European Trading Firms Eye APAC Derivatives Markets: Survey
Posted by Colin Lambert. Last updated: September 27, 2023
European proprietary trading firms and hedge funds are the latest group to apparently be eyeing Asia-Pacific markets for their next growth opportunity, according to a new survey.
The survey, conducted by Acuiti with Trading Technologies, surveyed 53 executives at prop trading and hedge fund firms, also found, however, that there are unique challenges to markets in that region that must be overcome.
Of those surveyed, 59% were already trading derivatives on markets in APAC with a further 11% set to start doing so – Acuiti says 37% of respondents who traded on markets in APAC said that trading in the region was more profitable than on markets in Europe, a view particularly pronounced among hedge funds.
As far as the challenges are concerned, the primary obstacle appears to be finding the right local partners and understanding local rules. Another major challenge for prop firms was gaining access to regional derivatives markets via their preferred clearing firm.
Technology requirements were lower down the list of challenges. Over the past decade, third-party front office vendors have made substantial investments in expanding connectivity to exchanges in APAC, significantly reducing the cost of entry for their clients when it comes to engaging new markets.
The survey also found, unsurprisingly perhaps, that Japan is the most commonly traded market in the region, followed by Australia and Hong Kong and that Singapore was the easiest market to connect to and China the hardest. Firms trading Indian onshore markets reported the highest profitability from trading in APAC, and equity futures are seen as the asset class with the most potential in APAC over the next three years.
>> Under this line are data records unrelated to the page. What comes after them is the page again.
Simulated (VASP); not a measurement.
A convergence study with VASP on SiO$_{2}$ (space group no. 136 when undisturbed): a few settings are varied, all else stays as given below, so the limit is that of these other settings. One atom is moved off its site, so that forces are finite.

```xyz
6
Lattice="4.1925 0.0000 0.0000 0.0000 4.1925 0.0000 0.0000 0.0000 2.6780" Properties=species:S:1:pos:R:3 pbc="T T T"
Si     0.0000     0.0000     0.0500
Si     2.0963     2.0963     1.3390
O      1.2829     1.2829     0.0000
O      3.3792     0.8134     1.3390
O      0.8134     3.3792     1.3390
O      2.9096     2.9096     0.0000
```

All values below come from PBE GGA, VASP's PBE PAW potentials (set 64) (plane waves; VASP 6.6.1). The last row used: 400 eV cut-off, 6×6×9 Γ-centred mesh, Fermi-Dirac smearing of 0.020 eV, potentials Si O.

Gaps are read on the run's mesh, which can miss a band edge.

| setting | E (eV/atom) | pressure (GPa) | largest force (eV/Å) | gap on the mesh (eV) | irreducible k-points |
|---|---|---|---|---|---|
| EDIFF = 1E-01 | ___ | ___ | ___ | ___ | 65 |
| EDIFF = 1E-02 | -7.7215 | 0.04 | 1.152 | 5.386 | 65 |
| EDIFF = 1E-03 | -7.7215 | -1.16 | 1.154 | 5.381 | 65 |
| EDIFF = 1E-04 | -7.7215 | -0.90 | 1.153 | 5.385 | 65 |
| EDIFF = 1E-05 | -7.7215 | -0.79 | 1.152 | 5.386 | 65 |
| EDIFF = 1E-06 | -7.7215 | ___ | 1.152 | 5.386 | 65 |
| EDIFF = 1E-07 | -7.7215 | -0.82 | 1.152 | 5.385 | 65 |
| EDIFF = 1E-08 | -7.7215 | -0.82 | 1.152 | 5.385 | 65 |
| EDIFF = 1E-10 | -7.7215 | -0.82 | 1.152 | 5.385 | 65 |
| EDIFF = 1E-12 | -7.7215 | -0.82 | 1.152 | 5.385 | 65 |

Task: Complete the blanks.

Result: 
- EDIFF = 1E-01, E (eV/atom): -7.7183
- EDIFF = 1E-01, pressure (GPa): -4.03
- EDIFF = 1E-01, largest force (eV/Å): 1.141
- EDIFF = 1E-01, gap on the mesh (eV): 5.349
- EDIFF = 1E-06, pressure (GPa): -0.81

“APAC is the fastest growing region for listed derivatives trading volumes, and that is fuelling interest in trading in the region among European proprietary trading firms and hedge funds,” says Will Mitting, founder and managing director at Acuiti. “At the same time, many exchanges have invested in technology and processes designed to make it easier for international trading firms to connect and trade. This is creating a virtuous circle of growth that is set to continue.”